Why the method of reading floppy-disk data-tracks, laid out in the past log-entry, is not de-facto...

Again, the normal methods for data-extraction are sector-by-sector. Even the "read track" command technically does-so on a sector-by-sector basis.

(In fact, now that I think about it, I think I could've just as easily used the "read-sector" command, with the trick laid-out in the previous log).

Why *not* extract the entirety of a track, with *all* its data, including CRC, sector-IDs, gaps, and more... and let the PC process it?

Well, here's something:

...the sector is finally terminated by another gap, GAP3, of 80 bytes of 4eh. This gap is designed to be long enough to allow for any variations in recording speed and thus avoid the inadvertent overwriting of the following sector.

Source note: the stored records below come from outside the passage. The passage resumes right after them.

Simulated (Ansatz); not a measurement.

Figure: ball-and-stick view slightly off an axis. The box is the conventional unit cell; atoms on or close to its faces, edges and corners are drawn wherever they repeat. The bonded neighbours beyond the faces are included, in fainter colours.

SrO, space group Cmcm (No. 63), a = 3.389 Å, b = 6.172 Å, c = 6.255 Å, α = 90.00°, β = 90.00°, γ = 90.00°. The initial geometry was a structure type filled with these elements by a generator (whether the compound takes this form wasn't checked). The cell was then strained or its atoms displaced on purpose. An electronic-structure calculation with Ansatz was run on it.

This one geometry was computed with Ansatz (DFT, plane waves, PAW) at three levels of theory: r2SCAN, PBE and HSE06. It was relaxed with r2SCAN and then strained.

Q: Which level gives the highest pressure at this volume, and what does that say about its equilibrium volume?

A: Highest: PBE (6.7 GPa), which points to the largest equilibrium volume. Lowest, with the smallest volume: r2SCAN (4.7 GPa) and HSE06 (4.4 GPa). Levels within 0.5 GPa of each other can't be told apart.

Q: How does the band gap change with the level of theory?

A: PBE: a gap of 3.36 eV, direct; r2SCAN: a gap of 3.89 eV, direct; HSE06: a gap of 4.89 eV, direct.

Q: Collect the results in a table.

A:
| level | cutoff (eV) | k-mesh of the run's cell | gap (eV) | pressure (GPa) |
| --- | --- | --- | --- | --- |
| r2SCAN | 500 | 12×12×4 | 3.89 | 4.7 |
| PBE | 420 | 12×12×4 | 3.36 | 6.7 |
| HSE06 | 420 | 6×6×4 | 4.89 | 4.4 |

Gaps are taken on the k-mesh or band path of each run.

That's apparently an extreme oversimplification...

Basically, before every section of information (not going to call it 'data', since that's confusable with the data section, and not going to call those sections 'sectors' similarly...). Between each section of information, be that section the "Sector ID", the "Data", or the "Track ID" sections, there's a "gap" followed by a bunch of "sync" bytes.

In other words, each of these sections of information is kinda like a barcode-label, the read/write head a bit like a barcode-reader. So, on a single track, on a single side of a floppy-disk, containing 10 sectors of user-data, it's somewhat like 21-ish pieces of sticky-backed paper, each with a printed-on bar-code.

They're most-likely *not* perfectly-aligned with each other, nor perfectly-spaced. And most-likely each bar-code scanner (human) will scan each barcode at a different rate, most-likely very different from that it was written-at. Thus, each barcode has its own syncing information. Likewise, each section of information on the diskette has its own syncing information.

So... treating it as "the trick" does... is a bit misleading. In fact, I've just been browsing the hex-dump of a single track and found that by the time the second sector is read, data comes through *completely* wrong.

The sync-bytes are supposed to be 0x00, and yet they appear as 0xff! The gap3 bytes are supposed to be 0x4e, yet they're coming through as 0x21!

(Wait, what?!)

OK, I could expect a certain amount of bit-shift... ... but 0x00 is *nothing* like 0xff, bit-shift-wise, right...? Nor is 0x21 a simple bit-shift away from 0x4e.

So now... I haven't analyzed it *completely*, but my thought, here, is that it's not actually shifted by a whole *bit* worth of data, but by *half* a bit as stored on the magnetic-media... Wherein it's necessary to look into MFM. Essentially, each data-bit on the magnetic-media is stored as *two* "bits" such that each data-bit contains a transition between 0 and 1. (or, maybe, North and South polarization?). The purpose being to allow the disk-controller to *sync* to the inherent "bit-clock" stored in those transitions.

But, of course, since I'm using "the trick" it did that syncing *long* ago, (512 data-bytes, + a bunch of other information/header-bytes), and kept that sync with every bit-transition thereafter, rather than trying to resynchronize with every "sync" section, as it would've if I'd've requested the read of each properly-sized *sector.*

So, for the *first* sector's worth of data everything's aligned properly... The syncing happened on its sector-header. But every "sync" and "gap" section, thereafter, could be *completely* misaligned... maybe a full-bit which would be easy to see, or maybe a half-bit as I think I've found, here... Maybe *several* bits/half-bits... Or, judging by that earlier-quote, it could even be misaligned by *several bytes*.

Further-still... who's to guarantee that each section is aligned at the magnetic-bit-level...? Maybe they're askew by 1/3 or 1/10th of a bit...?

I *think* what'd be seen, then, is a few bytes that don't make sense (after the end of one section and upon entry of the next)... and then after a little while the disk-controller's clock will have re-synced with the edges in the data-bits. BUT, again, there's nothing that forces that to be synced *in phase*, only *in frequency*. So, I think, it could be off by a "half-bit" after a few bytes' worth of settle-time.

....

Which means...

Essentially...

re-implementing quite a bit of the floppy-disk-controller's "syncing" system, now in software, and analyzing the data bit-wise, rather than byte-wise... and, plausibly, there being some data (even if stored/retained without-error) that will be interpretted in-error. Thankfully, that should only happen on the gap/sync bytes, right?

(And... all this assumes that the controller can [or attempts to] maintain sync with bit-edges in fields *other* than just the sync-pattern... which would be controller-specific, no?).